I really hate running into old acquaintances, people I should maybe know their names, but it's been 20 years and a couple hundred pounds since I last saw them, so I have no idea who they are. It happened to me last night at the party for our nephew. A guy came up to me and said very bluntly "you don't remember who I am, do you?" I was focused on watching my Wife and Mijo dancing and having a good time laughing, so he also caught me off guard. I was like "Nope." I wasn't rude about it, and quickly focused my energy on him, but I could not place him. He started talking about my brother and I guess he is related to the people who sold the house to my brother, which were people who we grew up with. I was even trying to figure out if this was the older guy who lived there, when we were growing up, but he was older and a tad slow. This guy said he went to school with my brother-in-law, and I guess my brother. He then rattled some names of his cousins and while we talked, I thought he said he was one of the cousins, those guys I remember. The older dude was kind of a bully when we were little, but then after high school, I ran into him, and he was only 5ft 5in and not big at all, so I remember thinking why was this guy a bully? I was classmates with his brother and him I always liked, he was more subdued and could hold a conversation. There were a few more brothers, but it was all kind of a blur. I got into the conversation, he asked about my brother and family, told him we were all doing good, but I didn't get into any specifics, it was loud and hard to talk with the music.
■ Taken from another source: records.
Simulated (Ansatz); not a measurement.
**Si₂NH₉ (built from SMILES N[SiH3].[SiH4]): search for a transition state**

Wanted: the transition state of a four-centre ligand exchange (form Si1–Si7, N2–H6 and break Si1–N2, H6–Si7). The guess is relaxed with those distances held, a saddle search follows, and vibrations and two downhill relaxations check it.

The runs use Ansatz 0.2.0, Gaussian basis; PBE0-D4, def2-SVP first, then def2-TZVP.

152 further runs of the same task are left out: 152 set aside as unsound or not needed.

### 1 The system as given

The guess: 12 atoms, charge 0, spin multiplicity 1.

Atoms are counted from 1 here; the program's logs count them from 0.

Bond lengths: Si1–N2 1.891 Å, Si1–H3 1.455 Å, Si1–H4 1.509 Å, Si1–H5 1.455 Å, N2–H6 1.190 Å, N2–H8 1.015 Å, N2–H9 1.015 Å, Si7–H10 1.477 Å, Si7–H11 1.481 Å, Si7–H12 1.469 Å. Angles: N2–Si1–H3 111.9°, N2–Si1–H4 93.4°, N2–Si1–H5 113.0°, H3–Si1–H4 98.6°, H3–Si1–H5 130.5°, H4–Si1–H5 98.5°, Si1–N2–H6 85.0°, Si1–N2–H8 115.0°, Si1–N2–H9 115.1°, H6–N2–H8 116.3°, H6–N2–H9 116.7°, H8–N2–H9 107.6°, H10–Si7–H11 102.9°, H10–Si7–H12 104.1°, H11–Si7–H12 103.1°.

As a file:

After a while, he referenced his cousin again and then I was confused because I thought that was him, so now I had no idea who I was talking to. I kept it pleasant and eventually he moved over to get a drink or something. I just hate encounters like that, it is probably the biggest reason I hate going down and visiting my folks. I left my hometown in 1991, and every time my mom or my siblings start into some story it's "you remember Chucha or Tacuache" (it's always some stupid nickname). I calmly say no, they repeat the name, like maybe I didn't hear it, then it's "well, it's because you're stuck up and live in the big city." The idea that I haven't lived there 30 years doesn't seem to matter to anybody. Not to mention if they show me a picture on Facebook, it doesn't help because when I moved away in 1991, we were all barely out of our teens. Everybody has a gut and grey hair or balding, but I'm the ass who can't remember anybody.
This is what I like about the big city, anonymity. Nobody recognizes me, I feel free to walk around the HEB without being recognized by someone from my past. I was recognized a couple months ago by one of Girlie's friends, but she did it smartly by saying her name and who we both know. Of course, I remembered her that way, I've still got pictures of her in Halloween costumes somewhere in my phone. But some assholes come up and insist you remember them, but won't give you any clues, those people can go play in traffic, for all I care.